Scotiabank’s Commodity Price Index hit a new high in April, the bank said today.

The index, which measures price trends in 32 of Canada’s major exports, posted consecutive record highs in each month so far this year, Scotiabank announced today.

The All Items Index jumped by 5.7% over March and has now advanced 197.2% above the cyclical low in October 2001. As well, the bank noted that the current upswing has outpaced the huge expansion which occurred in the 1970s following the Arab oil embargo.

West Texas Intermediate (WTI) oil prices surged to a new Nymex intraday trading record of US$133.72 per barrel on yesterday, more than double year-earlier levels of US$63.53, notes Patricia Mohr, vice-president, economics and commodity market specialist at Scotiabank.

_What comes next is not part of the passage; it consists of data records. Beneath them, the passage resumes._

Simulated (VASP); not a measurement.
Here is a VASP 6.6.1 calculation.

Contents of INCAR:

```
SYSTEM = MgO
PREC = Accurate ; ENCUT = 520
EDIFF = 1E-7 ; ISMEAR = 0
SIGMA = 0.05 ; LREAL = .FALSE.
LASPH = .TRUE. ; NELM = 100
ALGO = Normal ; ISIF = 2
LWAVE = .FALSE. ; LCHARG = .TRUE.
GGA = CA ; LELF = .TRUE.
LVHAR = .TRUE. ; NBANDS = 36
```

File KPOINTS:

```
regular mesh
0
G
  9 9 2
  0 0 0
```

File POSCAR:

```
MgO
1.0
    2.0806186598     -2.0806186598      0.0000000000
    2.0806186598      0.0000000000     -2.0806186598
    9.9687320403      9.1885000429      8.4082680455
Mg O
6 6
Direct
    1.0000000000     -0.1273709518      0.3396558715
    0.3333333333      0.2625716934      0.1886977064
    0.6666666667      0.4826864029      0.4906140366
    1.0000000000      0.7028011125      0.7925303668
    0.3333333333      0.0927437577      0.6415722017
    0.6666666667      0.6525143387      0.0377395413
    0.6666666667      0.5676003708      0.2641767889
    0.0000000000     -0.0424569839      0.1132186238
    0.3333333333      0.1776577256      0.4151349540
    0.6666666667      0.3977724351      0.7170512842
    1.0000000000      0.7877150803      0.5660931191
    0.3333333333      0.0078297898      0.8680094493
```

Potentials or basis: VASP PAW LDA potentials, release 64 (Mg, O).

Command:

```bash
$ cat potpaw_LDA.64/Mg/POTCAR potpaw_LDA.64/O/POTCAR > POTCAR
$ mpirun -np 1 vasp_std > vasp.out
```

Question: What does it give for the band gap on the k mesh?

“Following a detailed analysis of global supply and demand developments, pointing to very tight non-OPEC supplies, we are upwardly revising our WTI oil price forecast to an average of US$125 for 2008, assuming prices of US$140 in the second half of the year, and US$135-140 for 2009,” says Mohr. “Sustained high prices are expected over the balance of the decade.”

“While important, our own analysis indicates that challenges in bringing on stream new oil fields in non-OPEC regions overwhelmingly account for today’s spectacular crude oil prices,” Mohr adds. “Geopolitical supply risks loom large in a world where the oil system is operating near full capability. The interest by hedge funds largely reflects the perception of very tight supplies and resource scarcity and does not represent a bubble. It should be noted that the U.S. dollar has actually steadied since late March and has had only a slight impact in boosting prices from US$100 to today’s US$133.”

Aside from the Alberta oil sands, the report notes, Russia and Kazakhstan are two of the regions thought to offer the greatest potential for expanding world oil supplies. Russia, the world’s second largest oil exporter after Saudi Arabia, had been a bright spot earlier in the decade, with annual production rising 712,000 barrels per day from 2001-04 and 238,000 barrels per day from 2006-07. However, output fell in the first four months of 2008 and is expected to be flat-to-down, at best, this year.

Oil consumption growth in ‘China, other Asia and the Middle East’ at an estimated 950,000 barrels per day will account for the bulk of world demand growth in 2008, with G7 consumption declining by roughly 420,000 barrels per day, centred in the United States, and demand in the rest of the world advancing by 480,000 barrels per day for an overall increase of one million barrels per day. Asian demand growth may turn out even higher, given China’s strong 11% year-over-year growth in apparent consumption in March, met by robust imports of gasoil (diesel) used in agriculture and as a back-up in case of coal-fired or gas-fired electricity shortages.

Government subsidies, intended to reduce inflationary pressures, are shielding consumers in much of emerging Asia and parts of the Middle East and Latin America (Brazil) from extraordinary crude oil prices. As an example, retail gasoline prices in China in mid-May at US$0.77 per litre and in Malaysia at US$0.58 are much lower than US$1.01 for gasoline in the United States and US$1.30 in Canada (including government taxes.)

Meanwhile, the Metal and Mineral Index led the way in April, jumping 12.1% month-over-month. While most base and precious metal prices eased, huge gains in coking coal and potash at the Port of Vancouver pushed the sub-index to a record high.